Enthusiasms No 37|
A collection of shorter pieces on subjects of
interest, outrage or enthusiasm ...
One of the most interesting websites to appear in a good long while is that featuring transcriptions of the printed volumes chronicling the proceedings of the Old Bailey. At present the first half of the eighteenth century is covered, but a much broader chronological span is planned. A friend 'in the know' tells me that further trial details are due to be posted on the site during 'late spring,' and that the project will be completed early in 2004. From her research point-of-view, things will hot up after 1788, when numerous Gypsies begin to be transported or hanged, primarily for horse stealing. But already there is a considerable amount to interest at least some readers of Musical Traditions.
Far from being dry and boring, the trial accounts bring to life an era which is most often inaccessible, and which seldom appears with such vivid detail, unmediated by the prejudices of historians. In addition to lurid and often quite unsettling accounts of atrocities perpetrated within the underbelly of London society, here may be found numerous performance details of a traditional culture long since defunct of fiddlers, dancers, singers, dancing masters, owners of public houses where dancing took place (including an early reference to an Irish dance club in London), and music played in booths at fairs.
In the wake of reading many of the trial details I was listening to the excellent Topic double CD of Harry Cox. His phenomenal repertory included numerous ballads and songs derived from broadsides, issued, by and large, during the nineteenth century, but including some which had been in currency prior to that date. Armed now with these accounts I found I was able to appreciate the details of the songs with a renewed intensity. Many themes run throughout both sources sailors ashore, bilked by painted doxys of their bright golden store; masked highwaymen robbing on the King's highway; the injustices of transportation to Van Dieman's Land, often for seemingly inconsequential offences. In fact, all the rigs of the time.

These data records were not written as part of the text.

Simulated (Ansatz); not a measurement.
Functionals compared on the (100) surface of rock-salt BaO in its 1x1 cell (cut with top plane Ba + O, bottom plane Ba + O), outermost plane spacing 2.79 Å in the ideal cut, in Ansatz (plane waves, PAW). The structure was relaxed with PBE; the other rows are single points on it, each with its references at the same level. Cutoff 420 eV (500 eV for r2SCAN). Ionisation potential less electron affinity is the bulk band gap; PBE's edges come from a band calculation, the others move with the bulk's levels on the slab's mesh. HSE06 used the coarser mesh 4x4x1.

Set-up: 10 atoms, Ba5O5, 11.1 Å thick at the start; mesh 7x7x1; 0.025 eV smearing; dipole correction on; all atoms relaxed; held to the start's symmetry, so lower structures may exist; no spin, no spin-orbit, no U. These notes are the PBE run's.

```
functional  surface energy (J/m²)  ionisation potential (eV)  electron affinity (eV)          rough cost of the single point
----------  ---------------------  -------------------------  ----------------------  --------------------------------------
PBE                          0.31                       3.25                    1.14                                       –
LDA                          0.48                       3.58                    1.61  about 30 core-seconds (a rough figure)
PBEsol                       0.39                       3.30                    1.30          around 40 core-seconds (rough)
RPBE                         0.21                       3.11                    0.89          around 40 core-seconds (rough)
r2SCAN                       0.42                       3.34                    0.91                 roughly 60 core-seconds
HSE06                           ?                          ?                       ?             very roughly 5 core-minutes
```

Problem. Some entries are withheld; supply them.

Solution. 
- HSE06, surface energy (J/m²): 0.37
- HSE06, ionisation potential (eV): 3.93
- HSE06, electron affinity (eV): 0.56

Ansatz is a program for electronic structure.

The website is fully searchable by keyword, either singly or in a combination of two words or more, and response time is very fast. In addition to recent transcriptions of the published blackletter proceedings, reproductions of the original pages are accessible with a click of a mouse. One problem is highlighted in blackletter script many of the 's' characters (though not all - there was a formal usage) appear as an 'f'. This has resulted in a number of errors. Most amusingly, perhaps, is a relatively frequent appearance of that unusual musical personage, the 'sidler'. No doubt such errors will be corrected as time and opportunity allow.
In addition to the trial accounts, the advertisements which appear in the published volumes have also been transcribed. These too hold a fascination. Before you rush off to examine the site at your leisure, I offer details of the following two books, newly-published in 1731, which bear directly on research currently being undertaken by scholars:
Advertisement from Old Bailey Proceedings; Humphrey Parsons , Session VII, Wednesday 8th September 1731, 1-20 The Proceedings of the Old Bailey Ref s17310908-426
The Singing Master's Guide to his Scholars: With the Psalms according to the Old and New Translations ; the Old on one side, and the New on the other. By several Hands , viz. Sternhold and Hopkins, Barton, Patrick, Tate and Brady, Milbourne and Sandys. Contriv'd for Common Use With the Tunes in Two Parts. By Daniel Warner . of Ewelm in Oxfordshire, Singing-Master. Price bound 2 s 6d.
This Day is Publish'd,
WITT Musically Embelish'd; being a Collection of Forty New English Ballads; the Words by divers eminent Hands set to Musick, with a thorough Bass for the Harpsichord, by Mr. John-Frederick Lampe , and the Tunes all transposed for the Flute. Price 5 s. Engrav'd, Printed and Sold by T. Cobb, who marry'd the Widow of Mr. John Cluer , at the Printing-Office in Bow-Church-Yard , London. Where may be had the Third Edition of the Modern Musick-master , or the Universal Musician . Consisting of Instructions to Singing , and Directions to play on the Common Flute, German Flute, Hautboy, Violin, Harpsichord, or Organ. With a brief History of Musick, from its Origin to this present Time. In which Volume is included many other valuable Pieces, engrav'd on above 320 Plates, price 7 s. 6 d. Also, Books of Instructions for any single Instrument, pr. 1 s. 6 d.